Trump campaign plans $1 million advertising attack after Biden's black voters comment

The campaign has seized on the remarks since Biden made them in an interview on the radio show "The Breakfast Club" in which host Charlamagne Tha God told Biden he should come to the studio in New York City for another interview, telling the former vice president that "we've got more questions."

"You've got more questions?" Biden replied. "Well, I tell you what, if you have a problem figuring out whether you're for me or Trump, then you ain't black."

Charlemagne responded that "it don't have nothing to do with Trump. It has to do with the fact" that he wants something to benefit the African American community.

In the phone call Friday with reporters and Trump campaign senior adviser Katrina Pierson, Scott said he was "shocked and surprised" by Biden's comment.

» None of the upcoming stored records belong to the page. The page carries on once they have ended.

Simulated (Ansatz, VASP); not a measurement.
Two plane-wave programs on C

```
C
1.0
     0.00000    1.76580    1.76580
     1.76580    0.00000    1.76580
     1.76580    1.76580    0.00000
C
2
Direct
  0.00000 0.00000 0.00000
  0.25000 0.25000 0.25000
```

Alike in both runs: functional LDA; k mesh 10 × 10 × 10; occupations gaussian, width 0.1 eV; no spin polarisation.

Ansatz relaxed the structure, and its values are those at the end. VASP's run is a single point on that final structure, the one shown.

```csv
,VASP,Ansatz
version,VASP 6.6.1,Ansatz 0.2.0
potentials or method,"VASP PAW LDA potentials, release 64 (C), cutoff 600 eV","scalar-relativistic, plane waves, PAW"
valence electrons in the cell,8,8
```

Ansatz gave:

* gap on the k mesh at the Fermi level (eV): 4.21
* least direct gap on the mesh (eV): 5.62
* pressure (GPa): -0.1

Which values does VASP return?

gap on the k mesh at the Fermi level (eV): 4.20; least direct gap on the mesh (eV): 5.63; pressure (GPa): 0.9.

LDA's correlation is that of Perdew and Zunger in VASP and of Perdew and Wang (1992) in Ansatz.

"I could not believe my ears, that he would stoop so low to tell folks what they should do, how they should think and what it means to be black," Scott said.

A campaign official on background told CNN these new round of advertisements will be digital only and come in two different forms -- a video montage centered around Biden's comments. That will run nationally.

The second ad will focus on Biden's role in the 1994 crime bill, which expanded the federal death penalty and created dramatically harsher sentencing laws including "three strikes," mandatory life terms for people with at least three federal violent crime or drug convictions. That ad will run in specific swing states.

The ads will appear on an array of platforms, including Instagram, Facebook and Google.

Politico first reported the news of the planned ad blitz by the Trump campaign.

Later on Friday afternoon, Biden addressed his comments in a call with the US Black Chamber of Commerce, saying, "I shouldn't have been so cavalier" and insisting he doesn't take black voters for granted.

"The bottom line of all of this perhaps I was much too cavalier. I know that the comments have come off like I was taking the African American vote for granted but nothing could be further from the truth. I've never, ever done that and I've earned it every time I've run," he said.

"I was making the point that I never take the vote for granted and in fact I know in order to win the presidency, I need the African American vote," Biden said. "I shouldn't have been such a wise guy. I shouldn't have been so cavalier."

The interview was Biden's first appearance on "The Breakfast Club," a popular nationally syndicated radio show broadcast from New York City that other leading Democratic presidential candidates appeared on during the primary.

He called Biden "a very intricate part" of the legal system disenfranchising black Americans. He cited Biden's role in legislation such as the 1994 crime bill.

Biden's win in the Democratic primary was fueled primarily by his support from African American voters, particularly older ones, who catapulted him to the win in South Carolina that set the stage for Biden to all but end the race in the following weeks.

A Quinnipiac University poll released Wednesday found Biden with 81% support among black voters to Trump's 3%.